Struggling to Cope with Growing Email Volumes in Customer Service? Turn to AI and Machine Learning for Help!

By: Gustavo E Perez-Lopez

Email is still King in Digital Customer Service

Email is still King in Digital Customer Service

Despite the steep increase in popularity of live chat and instant messaging, specially amongst Millennials, email remains one of the most used communication channels by customers.

The “Email Statistics Report 2019-2023”, published by the Radicati Group, reveals that the worldwide daily email traffic – including all business and personal emails sent and received per day - will exceed 293 billion in 2019[i]. It is predicted to reach 347 billion by year-end 2023, growing at a 4-5% annual rate.

Moreover, a recent survey by Forrester concluded that “email is still the most commonly used digital customer service channel — 54% of customers have used email customer service channels in the last year”.[ii]

To manage the ever-growing number of emails – and other – customer interactions, the usual solution by customer service teams has been to hire additional staff, incurring high costs. However, available automation and AI technology today offer a more economic alternative to contact centre managers with tight budgets to cope with increasing email interaction volumes.

In this blog I will review a few specific cases related to email handling where AI and Machine Learning can help to automate certain tasks and not only keep headcount costs on budget, but also to improve customer service efficiency and response times.

Email Classification and Routing

Email Classification and Routing

Many of the currently available email management systems use a number of dedicated mailboxes or email queues to identify the service being requested and automatically route the inquiry to the appropriate department within the company. For example, new orders are sent to orders@company.com, while requests for product refunds go to refunds@company.com, and questions about invoices, payments, etc. should be directed to accounting@company.com.

However, in practice many users just write their enquiries to a single generic email address, such as info@company.com or support@company.com, regardless of the nature of their request. In such cases, those emails are first read and analysed by an email pre-processing team, and manually classified and sorted according to the relevant topic or service requested, then routed to the appropriate department (Ordering, Accounting, Refunds, etc) for further action and response.

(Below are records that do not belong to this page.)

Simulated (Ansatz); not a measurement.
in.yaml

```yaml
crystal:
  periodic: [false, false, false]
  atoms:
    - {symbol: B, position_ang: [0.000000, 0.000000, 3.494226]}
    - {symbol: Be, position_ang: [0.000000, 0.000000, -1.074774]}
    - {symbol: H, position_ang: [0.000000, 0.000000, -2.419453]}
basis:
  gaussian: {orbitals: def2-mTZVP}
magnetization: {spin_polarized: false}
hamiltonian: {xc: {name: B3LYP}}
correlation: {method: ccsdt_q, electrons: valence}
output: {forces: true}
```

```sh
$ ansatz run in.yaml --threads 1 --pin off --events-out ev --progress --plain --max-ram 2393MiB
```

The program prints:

Despite being a very frequent practice, this represents an unsustainable approach for various reasons:

  1. Manually classifying emails is a lengthy process resulting in long email response times, which in turn causes customer dissatisfaction.
  2. It requires keeping a very large staff to perform a manual task which adds little or no value to the end customer.
  3. Human resources being the highest cost factor in customer service, maintaining and growing such a team quickly becomes economically unfeasible.

Assuming a customer service representative answers on average 50 emails per day, to handle a daily volume of 1000 emails would require a staff of 20 people. That is a huge cost! Available AI technology today can help automate a large part of the process, in particular determining the topic of the email (labelling the request), routing it to the appropriate queue or department, and even sending automated responses without human intervention.

Prioritising Customer Support Tickets

Prioritising Customer Support Tickets

Let’s now look at another scenario, namely prioritising and assigning customer support tickets received via email.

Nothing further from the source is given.